[Sigia-l] The future of WWW...
Listera
listera at rcn.com
Thu Jun 3 20:25:20 EDT 2004
Stew Dean:
> At 04:38 03/06/2004, Listera wrote:
>> Look and feel should not be mandated.
> But from experience a consistent look and feel is beneficial to the user.
(Those were not my word, I was quoting from the article.)
Here's the crucial passage for me:
------------
[Regarding the 8 different web sites/apps pictured at
<http://tinyurl.com/3axwu>:]
What do they have in common? graphics, text, hyperlinks. The appearance,
layout, navigation in other words, the user experience is unique to
each. From a design perspective, they have more in common with their offline
counterparts than with each other.
HTML, perhaps inadvertently, provides the ability to create custom
presentations of information with a visual design that may be unique to the
document. The same flexibility is now required for interaction design. Like
it or not and many UI specialists don't the Web is a varied, diverse
place, where the lines between application functionality, content, and
branding are already blurred and becoming more so over time. Even desktop
operating systems are morphing, becoming more graphical and media-like. The
age of standardized, rule-based UI design "any color you like, as long as
it's black" is coming to an end, and the underlying systems need to take
this into account.
------------
Before WWW, we never had such an intertwining of UI and content. While many
of the web *sites* on the Internet don't look like conventional
*applications* we are accustomed to from our desktop experience, they are
very much interactive applications in every sense of the word. That
"consistent look and feel" you mention is dissolved into an amorphous form
suggested by its own content. That alone shouldn't mean that it's not
usable. If it is not usable, it only means that it was designed
incompetently, not that it lacks "conventional" look and feel.

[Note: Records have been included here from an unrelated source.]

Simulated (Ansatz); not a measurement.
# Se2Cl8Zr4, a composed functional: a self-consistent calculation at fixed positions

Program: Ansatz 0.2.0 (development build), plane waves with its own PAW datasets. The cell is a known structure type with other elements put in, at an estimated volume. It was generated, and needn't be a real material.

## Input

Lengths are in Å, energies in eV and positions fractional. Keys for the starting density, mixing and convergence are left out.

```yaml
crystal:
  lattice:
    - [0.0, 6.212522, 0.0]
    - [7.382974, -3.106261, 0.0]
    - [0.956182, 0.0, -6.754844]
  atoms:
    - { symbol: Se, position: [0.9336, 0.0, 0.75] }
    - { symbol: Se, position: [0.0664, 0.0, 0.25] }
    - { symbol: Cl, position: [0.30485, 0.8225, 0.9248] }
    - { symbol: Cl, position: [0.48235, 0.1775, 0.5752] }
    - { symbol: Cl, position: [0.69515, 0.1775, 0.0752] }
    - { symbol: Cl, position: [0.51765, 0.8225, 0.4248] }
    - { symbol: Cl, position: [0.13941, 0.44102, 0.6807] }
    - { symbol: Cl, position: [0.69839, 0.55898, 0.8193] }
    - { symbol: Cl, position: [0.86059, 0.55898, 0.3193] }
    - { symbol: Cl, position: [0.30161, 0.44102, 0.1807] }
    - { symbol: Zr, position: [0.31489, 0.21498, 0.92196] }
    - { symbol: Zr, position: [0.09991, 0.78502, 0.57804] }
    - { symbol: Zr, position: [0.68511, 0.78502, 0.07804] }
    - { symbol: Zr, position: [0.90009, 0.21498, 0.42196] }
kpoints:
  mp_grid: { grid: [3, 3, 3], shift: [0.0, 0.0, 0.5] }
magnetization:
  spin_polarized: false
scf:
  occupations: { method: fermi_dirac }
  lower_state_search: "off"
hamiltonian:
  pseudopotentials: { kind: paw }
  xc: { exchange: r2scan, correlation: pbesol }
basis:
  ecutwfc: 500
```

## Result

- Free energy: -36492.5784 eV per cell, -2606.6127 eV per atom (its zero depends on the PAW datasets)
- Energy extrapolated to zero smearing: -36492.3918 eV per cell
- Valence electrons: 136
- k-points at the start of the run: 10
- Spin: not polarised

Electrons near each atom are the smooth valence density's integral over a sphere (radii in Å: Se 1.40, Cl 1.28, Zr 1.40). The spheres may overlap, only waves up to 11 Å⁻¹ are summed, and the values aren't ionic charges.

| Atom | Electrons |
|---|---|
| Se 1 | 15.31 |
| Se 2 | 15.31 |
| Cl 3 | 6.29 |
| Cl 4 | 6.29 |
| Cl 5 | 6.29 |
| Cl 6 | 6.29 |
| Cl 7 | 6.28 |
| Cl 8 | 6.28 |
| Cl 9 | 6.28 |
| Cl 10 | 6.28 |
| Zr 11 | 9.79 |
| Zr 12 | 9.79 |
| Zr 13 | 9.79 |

For example, the Disney site at <http://disney.go.com/home/today/index.html>
could have started with a Windows wizard, all bedecked with conventional UI
widgets. Yes, perhaps that may have been more familiar (as an
"application"), but better or more effective? I don't think so. If the
Disney site/app fails past the homepage for reasons of consistency,
architecture, navigation, etc., so be it. But that's a design competency
issue, not a matter of not adopting conventional UI paradigms.